Friday, December 26, 2008

Green wishes do come true

A couple of posts ago I mentioned that one of my goals was to build a coldframe.
Well, my farmer, Brian -- from the family that grows the food for the food co-op I belong to "Paige's produce"-- called a few days later to say he read the post and that he had a cold frame that was too small for the farm to use. I could have it if I wanted it. Someone had given it to him, and he would be happy to give it to me.

Sigh. Sometimes wishes do come true. I am so thankful for this opportunity.

Inspired by this new-found coldframe, I picked up the book "Four Season Harvest", by Eliot Coleman. It is fantastic. While I am not foolish enough to think I can grow enough food to feed my family even in winter, it did give me some ideas on how to make the most of the coldframe for seed starting and for growing cold-hardy veggies like spinach and carrots later into the season.

Thursday, December 11, 2008

Energy project No. 1: Garage door insulation

All right. I am gearing up for my first energy-efficiency project for the new year. As I mentioned, we want to reduce our annual electricity consumption by 20 percent next year.

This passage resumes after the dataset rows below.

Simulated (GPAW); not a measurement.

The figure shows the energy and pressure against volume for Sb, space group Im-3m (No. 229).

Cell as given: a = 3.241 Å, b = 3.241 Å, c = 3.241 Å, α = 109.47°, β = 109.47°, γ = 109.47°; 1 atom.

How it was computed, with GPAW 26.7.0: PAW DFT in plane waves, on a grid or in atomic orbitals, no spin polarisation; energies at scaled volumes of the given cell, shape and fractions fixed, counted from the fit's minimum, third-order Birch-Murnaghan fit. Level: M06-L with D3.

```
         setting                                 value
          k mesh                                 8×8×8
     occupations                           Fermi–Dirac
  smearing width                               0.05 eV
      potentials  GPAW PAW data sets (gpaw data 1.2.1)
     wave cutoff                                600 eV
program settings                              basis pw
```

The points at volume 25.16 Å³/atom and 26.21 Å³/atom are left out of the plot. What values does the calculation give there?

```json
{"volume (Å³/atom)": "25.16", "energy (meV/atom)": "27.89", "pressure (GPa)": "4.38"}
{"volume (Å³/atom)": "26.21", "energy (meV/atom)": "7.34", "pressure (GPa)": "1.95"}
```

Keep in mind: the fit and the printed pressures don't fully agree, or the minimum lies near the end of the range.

Now that the weather is cold, it's become clearer where our heating and cooling Achilles' heels are, and right now, it's the kitchen. Our kitchen is freezing, and it's obvious that the garage is the culprit. Our kitchen is separated from our very cold garage by one measly hollow-core door.

So, first we are going to insulate our garage door. Lowe's sells a kit by Owens Corning that will cost us about $65. The walls of our garage are actually pretty thick, so the garage door itself is likely the biggest culprit for heat transfer.

Second, we are going to replace the hollow-core door leading to the kitchen with a solid one. Cost? Not sure yet. We just started shopping.

I hope to have supplies in hand right after Christmas, and have these projects finished by early in the new year. Have to get those resolutions off to a good start, don't I?